I've got a feeling I got this album after seeing it advertised in the NME, back in those mid-eighties days when that magazine had yet to undergo its middlebrow makeover, and young people like me could absorb an education in the liberal syllabus of Ballard, Burroughs, Barthes, Bresson and, errr, Tarkovsky from its pages. Add this to the list of "posts explaining why NME isn't as good as was it was back in [insert appropriate decade here]."
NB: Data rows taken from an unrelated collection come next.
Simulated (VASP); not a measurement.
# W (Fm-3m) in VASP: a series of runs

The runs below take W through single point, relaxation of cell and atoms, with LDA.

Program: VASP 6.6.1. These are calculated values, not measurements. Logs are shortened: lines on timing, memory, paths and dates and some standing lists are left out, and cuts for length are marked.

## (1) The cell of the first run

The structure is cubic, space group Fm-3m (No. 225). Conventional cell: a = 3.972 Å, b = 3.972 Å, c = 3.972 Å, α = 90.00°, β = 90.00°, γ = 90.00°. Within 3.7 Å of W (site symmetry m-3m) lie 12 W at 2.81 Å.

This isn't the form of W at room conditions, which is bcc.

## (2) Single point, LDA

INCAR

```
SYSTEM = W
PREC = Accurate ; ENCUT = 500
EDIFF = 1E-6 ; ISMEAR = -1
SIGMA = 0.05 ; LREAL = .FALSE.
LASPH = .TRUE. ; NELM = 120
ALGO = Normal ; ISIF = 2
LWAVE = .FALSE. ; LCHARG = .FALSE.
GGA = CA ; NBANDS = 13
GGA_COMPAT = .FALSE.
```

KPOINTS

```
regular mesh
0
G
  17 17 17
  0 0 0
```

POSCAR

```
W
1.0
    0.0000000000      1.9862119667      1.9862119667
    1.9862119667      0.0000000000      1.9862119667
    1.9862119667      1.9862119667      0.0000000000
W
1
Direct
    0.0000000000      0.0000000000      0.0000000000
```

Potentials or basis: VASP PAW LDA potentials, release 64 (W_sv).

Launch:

It's an historical curio, and I won't pretend that I play it frequently. You really need your historian's sensibility to appreciate it fully, too. I listen through the prism of what has followed, and I hear the influence of/on early jazz of Antonio Russolo's Corale and Serenata, I hear pre-echoes of Luciano Berio's much later compositions in Hugo Ball's pieces for voice, and some of Giacomo Balla's works sound very modern, and reminiscent of the vaguely dadaist pop of Yello (it's a long time since I thought of them: I must go an check out how some of their old recordings sound now). Thus much of the revolutionary impact of these recordings has been absorbed and digested by our culture in the 80 or 90 years since they were made. Perhaps just Kurt Schwitters still sounds completely sui generis (notwithstanding the efforts of Messrs Eno and Byrne to channel him on songs like I Zimbra).
Of course the album, compiled by Colin Fallows and released by the Ark label in Liverpool, is no longer available. However, thanks to the wonderful people at UbuWeb, you can hear it all online.